Longest Consecutive Sequence in an Unsorted Array


Question

You are given an Array of numbers and they are unsorted/random order. You are supposed to find the longest sequence of consecutive numbers in the array. Note the sequence need not be in sorted order within the array. Here is an example :

Input :

A[] = {10,21,45,22,7,2,67,19,13,45,12,11,18,16,17,100,201,20,101}  

Output is :

{16,17,18,19,20,21,22}  

The solution needs to be of O(n) complexity.

I am told that the solution involves using a hash table and I did come across few implementations that used 2 hash tables. One cannot sort and solve this because sorting would take O(nlgn) which is not what is desired.

1
19
2/15/2013 6:18:29 AM

Accepted Answer

Here is a solution in Python that uses just a single hash set and doesn't do any fancy interval merging.

def destruct_directed_run(num_set, start, direction):
  while start in num_set:
    num_set.remove(start)
    start += direction
  return start

def destruct_single_run(num_set):
  arbitrary_member = iter(num_set).next()
  bottom = destruct_directed_run(num_set, arbitrary_member, -1) 
  top = destruct_directed_run(num_set, arbitrary_member + 1, 1)
  return range(bottom + 1, top)

def max_run(data_set):
  nums = set(data_set)
  best_run = []
  while nums:
    cur_run = destruct_single_run(nums)
    if len(cur_run) > len(best_run):
      best_run = cur_run
  return best_run

def test_max_run(data_set, expected):
  actual = max_run(data_set)
  print data_set, actual, expected, 'Pass' if expected == actual else 'Fail'

print test_max_run([10,21,45,22,7,2,67,19,13,45,12,11,18,16,17,100,201,20,101], range(16, 23))
print test_max_run([1,2,3], range(1, 4))
print max_run([1,3,5]), 'any singleton output fine'
4
9/17/2011 8:50:24 AM

You could have two tables:

  • Start table: (start-point, length)
  • End table: (ending-point, length)

When adding a new item, you would check:

  • Does value + 1 exist in start table? If so, delete it and create a new entry of (value, length + 1) where length is the "current" length. You'd also update the end table with the same end point but greater length.
  • Does value - 1 exist in the end table? If so, delete it and create a new entry of (value, length + 1), and this time update the start table (the starting position will be the same, but the length will be increased)

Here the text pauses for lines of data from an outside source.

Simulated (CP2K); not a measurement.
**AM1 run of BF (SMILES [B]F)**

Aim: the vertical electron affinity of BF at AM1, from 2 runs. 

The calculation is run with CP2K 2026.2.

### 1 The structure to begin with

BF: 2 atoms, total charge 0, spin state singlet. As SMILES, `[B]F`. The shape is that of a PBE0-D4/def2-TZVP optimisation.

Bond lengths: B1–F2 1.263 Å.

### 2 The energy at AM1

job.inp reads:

If both conditions hold, then you're effectively stitching two existing sequences together - replace the four existing entries with two new entries, representing the single longer sequence.

If neither condition holds, you just create a new entry of length 1 in both tables.

After all the values have been added, you can just iterate over the start table to find the key with the largest value.

I think this would work, and would be O(n) if we assume O(1) hash lookup/add/delete.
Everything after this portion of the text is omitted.